The papers in this post describe research on archiving and preserving digital information. Most papers have multiple authors, although I've credited by name only the author(s) who presented the paper. Entire papers are available in the conference proceedings; let me know if you'd like to see one.
Using Timed-Release Cryptography to Mitigate the Preservation Risk of Embargo Periods
Michael L. Nelson, et al
The speaker humorously described his team's research as one more in a series of preservation hacks. This research focuses on the problem of preserving open-access journals that have a subscription-only embargo period. If the journal suddenly stops publishing, open-access customers lose the journal's embargoed issues. As an interesting side note, Nelson points out that the typical embargoed journal model is the inverse of the typical newspaper embargo model, since newspapers generally offer free current content and paid access to archives.
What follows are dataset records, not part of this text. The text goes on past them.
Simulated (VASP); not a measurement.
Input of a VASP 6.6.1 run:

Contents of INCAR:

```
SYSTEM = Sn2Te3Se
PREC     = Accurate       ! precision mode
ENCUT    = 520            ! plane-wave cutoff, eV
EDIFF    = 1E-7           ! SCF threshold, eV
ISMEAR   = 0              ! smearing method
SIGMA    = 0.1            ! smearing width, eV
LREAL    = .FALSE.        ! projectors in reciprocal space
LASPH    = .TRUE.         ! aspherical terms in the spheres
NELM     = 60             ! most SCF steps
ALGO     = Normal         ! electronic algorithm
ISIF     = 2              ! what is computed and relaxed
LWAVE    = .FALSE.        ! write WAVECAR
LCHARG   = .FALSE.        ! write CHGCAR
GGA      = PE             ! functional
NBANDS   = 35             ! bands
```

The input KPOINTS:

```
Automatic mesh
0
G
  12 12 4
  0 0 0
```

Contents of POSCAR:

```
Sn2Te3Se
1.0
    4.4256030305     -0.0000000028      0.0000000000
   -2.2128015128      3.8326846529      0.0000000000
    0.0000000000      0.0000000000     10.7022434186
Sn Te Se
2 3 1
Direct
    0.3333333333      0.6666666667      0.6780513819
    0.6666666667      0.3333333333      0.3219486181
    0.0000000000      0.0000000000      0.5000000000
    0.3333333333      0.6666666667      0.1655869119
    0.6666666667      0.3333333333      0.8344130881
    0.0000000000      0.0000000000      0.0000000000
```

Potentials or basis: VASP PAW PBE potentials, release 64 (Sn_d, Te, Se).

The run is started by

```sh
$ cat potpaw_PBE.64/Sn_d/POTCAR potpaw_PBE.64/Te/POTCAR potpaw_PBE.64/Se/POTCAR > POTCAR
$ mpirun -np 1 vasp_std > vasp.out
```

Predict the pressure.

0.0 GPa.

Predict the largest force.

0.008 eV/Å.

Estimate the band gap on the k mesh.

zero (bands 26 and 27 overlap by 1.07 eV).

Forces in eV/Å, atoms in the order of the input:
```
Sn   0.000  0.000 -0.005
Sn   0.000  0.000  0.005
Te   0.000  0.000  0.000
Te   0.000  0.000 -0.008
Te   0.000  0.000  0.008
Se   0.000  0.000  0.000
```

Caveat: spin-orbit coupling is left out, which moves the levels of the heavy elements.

Nelson refers to the time between a journal's open-access release and its current release (usually 6-12 months) as the Preservation Risk Interval. LOCKSS, CLOCKSS, and Portico solve the problem of this risk interval for paid subscribers, but there is no current model for preserving open access to journal issues that will at a known future point become public. Nelson and his team are working within the concept of "lazy preservation" (McCown 2007, Smith 2008), which attempts to reconstruct lost public Web content from search engine caches. The team attempts to extend this concept to encrypted embargoed journal content, but must then address the further problem of preventing hackers from breaking a repository's encryption before the embargo period ends. To solve this problem, enter timed-release cryptography. Where "regular" public/private key encryption yields to a brute force attack (multiple machines working together to solve a puzzle), timed-release cryptography creates a puzzle that must be solved with serial computing. This means that there's no advantage to a brute force attack because each computer attempting to break the encryption must work the entire puzzle in order. So a timed-release encryption might be broken in 35 years by a 1999 computer, but broken in only 1 year by a 2033 computer - the quantity of processing time remains the same, regardless of the processor's power. The team's hypothesis is that timed-release cryptography can solve the problem of reliably encrypting embargoed journal content in a repository until its public release date.
The research team created a repository for embargoed journal articles to test this hypothesis. The repository was divided into various time-lock strengths that open as the embargoes expire over time. The repository was implemented with mod_oai, an Apache module for harvesting OAI data, and CRATE, a packing module. The team was able to show that this repository model would work, and point out that it's a complement to other preservation methods, including LOCKSS, CLOCKSS, and Portico.
What Happens When Facebook is Gone?
Frank McCown, et al
A fascinating paper that asks the question, "What happens to your data when your Facebook account disappears?" Many people spend a lot of time and effort on their Facebook pages, and could be devastated by the loss of all that information - photos, messages from friends and family, etc. The researchers have been working on ways of archiving Web 2.0 content. This is a difficult problem where Facebook is concerned because Facebook's terms of service agreement specifically forbids any automated crawling or data extraction, even of a user's personal content for personal use. The researchers have created an archiving framework for personal or 3rd party preservation of this kind of information, but haven't yet completed a viable software application. Their goal is to produce an automated archiver that installs as a Firefox add-on. While they admit that such a tool would totally violate Facebook's terms of service, they hope to use its existence to push Facebook into changing its policies.
Robust Registration of Manuscript Images
W. Brent Seales, et al
The researchers describe a process of 3D scanning that can account for and transform warped surfaces into flat, readable surfaces. This project worked on a 10th century manuscript of Homer's Illiad (the earliest known complete copy) which is very interesting to medieval and classical scholars not only for its text, but also for the marginalia scribbled in by centuries of readers and scribes. Over time, the vellum that the text was written on has warped, so traditional flat scanning or photographic methods are not able to capture completely readable images of the pages. The manuscript has also been rebound many times (trimmed a little more each time), so many marginal comments are now too close to the center of the book to be reliably imaged at all. The speaker describes some of the mathematics behind the 3D scanning, but most of the details are in the paper. Suffice it to say that the example images before and after flattening are pretty amazing. The project also captured images of the book taken under different lights - UV, infrared, natural, etc - and worked to overlay all those images into a final, flattened product. The results reveal text that's not readable (or even visible, sometimes) from the faded ink on the original vellum. Fascinating stuff.